I'm coming up to my second anniversary of being retired, so I figured this would be a good time to review the list of things I wanted to accomplish, now that I have time to enjoy breathing.
The two things that topped my list were learning to like to cook (notice I didn't say that I would learn to cook), and learning to garden. Both of these seemed like very simple pleasures. What could be more satisfying than getting physically involved in something other than my computer keyboard, right?
As it turns out, making those two simple ideas a reality has been an uphill battle. I originally thought a lack of time and energy stopped me from exploring cooking and gardening earlier in my life. I was wrong. It was a lack of motivation.
I now have as close to a dream kitchen as I could ever imagine--plenty or room, a huge island, lots of storage, and loads of sunshine. It's a wonderful room to spend time in. I have turned the oven on once. I have yet to turn on a burner. The microwave, the rice cooker, the slow cooker (occasionally), and dehydrator are my friends. I'm dubious about canning, but may give it a try--with adult supervision. On a scale of 100, I give myself 50 for learning to like to cook.
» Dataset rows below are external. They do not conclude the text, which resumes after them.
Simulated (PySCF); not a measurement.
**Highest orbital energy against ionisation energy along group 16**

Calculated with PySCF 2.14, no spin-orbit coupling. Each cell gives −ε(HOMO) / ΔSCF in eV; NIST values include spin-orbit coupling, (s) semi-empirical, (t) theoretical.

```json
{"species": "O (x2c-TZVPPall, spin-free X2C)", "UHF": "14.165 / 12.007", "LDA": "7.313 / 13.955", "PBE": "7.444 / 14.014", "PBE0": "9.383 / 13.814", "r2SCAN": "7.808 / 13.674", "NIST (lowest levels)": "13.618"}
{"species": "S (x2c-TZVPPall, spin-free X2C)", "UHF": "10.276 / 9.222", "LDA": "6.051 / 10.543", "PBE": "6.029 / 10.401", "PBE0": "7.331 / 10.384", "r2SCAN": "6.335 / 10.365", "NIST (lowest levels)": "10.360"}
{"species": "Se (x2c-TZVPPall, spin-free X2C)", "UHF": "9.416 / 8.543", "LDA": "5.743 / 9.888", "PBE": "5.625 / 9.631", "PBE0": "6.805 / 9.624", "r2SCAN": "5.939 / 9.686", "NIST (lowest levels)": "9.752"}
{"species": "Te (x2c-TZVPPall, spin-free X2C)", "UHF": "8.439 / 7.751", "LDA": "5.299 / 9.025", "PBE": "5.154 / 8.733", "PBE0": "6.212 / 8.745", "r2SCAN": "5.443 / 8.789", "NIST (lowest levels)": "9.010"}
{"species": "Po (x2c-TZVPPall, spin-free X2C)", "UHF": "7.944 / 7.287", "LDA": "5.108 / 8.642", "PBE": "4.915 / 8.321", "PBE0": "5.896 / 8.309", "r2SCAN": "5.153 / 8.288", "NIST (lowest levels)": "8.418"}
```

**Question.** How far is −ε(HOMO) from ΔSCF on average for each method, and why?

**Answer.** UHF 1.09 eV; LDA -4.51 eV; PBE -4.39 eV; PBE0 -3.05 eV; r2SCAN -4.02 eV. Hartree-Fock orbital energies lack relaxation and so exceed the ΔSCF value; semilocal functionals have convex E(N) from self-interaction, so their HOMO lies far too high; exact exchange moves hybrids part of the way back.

On to gardening. Last fall, one of our friends, a horticulturist, plotted out a new flower bed for us. My husband and a contractor dug up the area (including removing lots of gravel), pulled up the weeds, and fertilized it. I ordered and planted flower bulbs.
If it weren't for my husband dragging me away from the computer, it would never have occurred to me to see if those bulbs ever bloomed. Either I planted them right-side up, or the bulbs were smarter than me, because we now have flowers. I thought China might be enjoying flowers they've never seen before, but I was wrong. However, China might have a relatively new pair of gardening gloves. I no idea where they walked off to.
If I was living on my own, and was entirely responsible for maintaining my world, I could happily live with green-painted concrete and wire trees hung with last year's Christmas decorations. On a scale of 100, I give myself 60 for learning to garden.
But the good news is that I've accomplished a few things that weren't on that bucket list, which I can now toss in the trash. I've published some short stories, and I completed a draft novella. I guess I'm sticking with my computer keyboard after all. And I'm crocheting my way through all the yarn in my bin, a bin that doesn't ever seem to get empty (oops).